Raymond, born in 1175 at
Villafrance, near Barcelona, Spain, was of noble descent, like
his contemporary, Saint Thomas Aquinas. He was of the
illustrious family of Peņafort, related to the kings of Aragon.
Since his youth he was a bright and studious. At the age of
twenty he was professor of philosophy. He taught in Barcelona
for fifteen years, then went to Bologna, Italy, to study for his
doctorate in civil and canon law. He received the degree in 1216
and three years later returned to Spain.
On Good Friday of the year 1222,
Raymond entered the Dominican Order in Barcelona. He
always lived his vocation with great humility. He
practiced mortification. During his novitiate he prepared a
collection of "cases of conscience" for the guidance of
confessors and moralists. This work, entitled The
Summa of Penitential Cases, was the first guide of this
kind to be compiled.
Raymond was a zealous
preacher, reaching out to the Jews and
Moors (Muslims). He was also spiritual director for King James
of Aragon and Saint Peter Nolasco, whom he aided in founding the
Order of Our Lady of Mercy (Mercedarians) for the ransom of
captives from the Moors.
King James valued Raymond so
highly that on several occasions he sent him on missions to the
Holy See. At one time, however, he stoutly resisted Raymond's
admonitions regarding chastity, and a miracle was
required before the monarch consented to reform his life. This
miracle took place during a visit to Majorca on which Raymond
had accompanied the king in the hope of strengthening
Christianity there. They had been on the island only a short
time when Raymond discovered that the king was involved in a
sinful love affair with a woman of the court. The king refused
to listen to Raymond's protests, and when Raymond threatened to
leave the island, the king threatened with death anyone who
would give him passage. Thereupon, Raymond spread his cloak on
the water, set up his staff as a mast, and, having rigged up a
corner of the cloak as a sail, boarded this miraculous "boat,"

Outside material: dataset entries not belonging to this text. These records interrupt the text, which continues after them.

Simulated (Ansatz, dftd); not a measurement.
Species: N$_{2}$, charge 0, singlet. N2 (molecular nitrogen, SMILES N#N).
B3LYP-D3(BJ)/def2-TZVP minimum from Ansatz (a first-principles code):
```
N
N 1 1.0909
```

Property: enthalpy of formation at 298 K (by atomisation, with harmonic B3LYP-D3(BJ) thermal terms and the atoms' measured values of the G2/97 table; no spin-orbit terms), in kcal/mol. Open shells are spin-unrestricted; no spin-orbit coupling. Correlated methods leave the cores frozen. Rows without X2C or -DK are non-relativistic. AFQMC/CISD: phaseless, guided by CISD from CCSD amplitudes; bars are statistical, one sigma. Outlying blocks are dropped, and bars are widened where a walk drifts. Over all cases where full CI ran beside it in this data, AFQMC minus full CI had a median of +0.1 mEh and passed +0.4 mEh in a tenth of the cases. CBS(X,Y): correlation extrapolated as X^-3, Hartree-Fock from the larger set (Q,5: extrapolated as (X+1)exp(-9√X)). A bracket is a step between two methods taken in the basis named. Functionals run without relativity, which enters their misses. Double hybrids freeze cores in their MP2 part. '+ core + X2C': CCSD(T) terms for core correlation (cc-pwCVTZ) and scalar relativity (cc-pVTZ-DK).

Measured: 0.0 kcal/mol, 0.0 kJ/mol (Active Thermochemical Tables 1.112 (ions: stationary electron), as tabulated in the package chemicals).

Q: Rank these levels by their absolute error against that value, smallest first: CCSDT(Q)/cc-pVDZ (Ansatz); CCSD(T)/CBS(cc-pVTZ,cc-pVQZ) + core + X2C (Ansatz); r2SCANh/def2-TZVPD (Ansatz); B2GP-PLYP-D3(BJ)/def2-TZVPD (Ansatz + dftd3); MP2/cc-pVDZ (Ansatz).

setting his course for Barcelona. He arrived there the same day,
having covered 140 miles in about six hours. A great crowd
assembled at the waterfront witnessed the end of this marvelous
voyage, which inspired numerous conversions.
Raymond's work in Spain was
interrupted in 1230, when he was summoned to Rome by Pope
Gregory IX, appointed to the papal court, and made papal
confessor. He was then charged with the task of rearranging
and codifying the canon laws of the Church. His success
in this vast editorial job is astonishing, since he had to
rewrite and condense decrees that had been accumulating for
centuries. Completed in 1234., the work remained the most
authoritative compilation within the body of canon law until
1917, when a new code was published. Gregory sought to reward
Raymond by appointing him archbishop of Tarragona, but the saint
declined the honor and returned to Spain.
In 1238 Raymond was elected
general of the Dominican Order. This honor, too, was
unsought and undesired, but he humbly obeyed the decision of his
brothers, ruled them for two years, then resigned because of ill
health. Although he was now an elderly man, Raymond had no
intention of retiring. He was still concerned with converting
the Jews and the Moors, and so he contributed the alms he
received from bishops and princes to schools where missionaries
could be taught the Hebrew and Arabic languages. He also asked
Saint Thomas Aquinas to write a book exposing the errors of the
Mohammedan rationalists. Thomas complied by composing the Summa
contra gentiles, one of his most famous works.
Raymond died on January 6, the
Feast of the Epiphany, in 1275, the hundredth year of his life.
He was canonized in 1601 by Pope Clement VIII.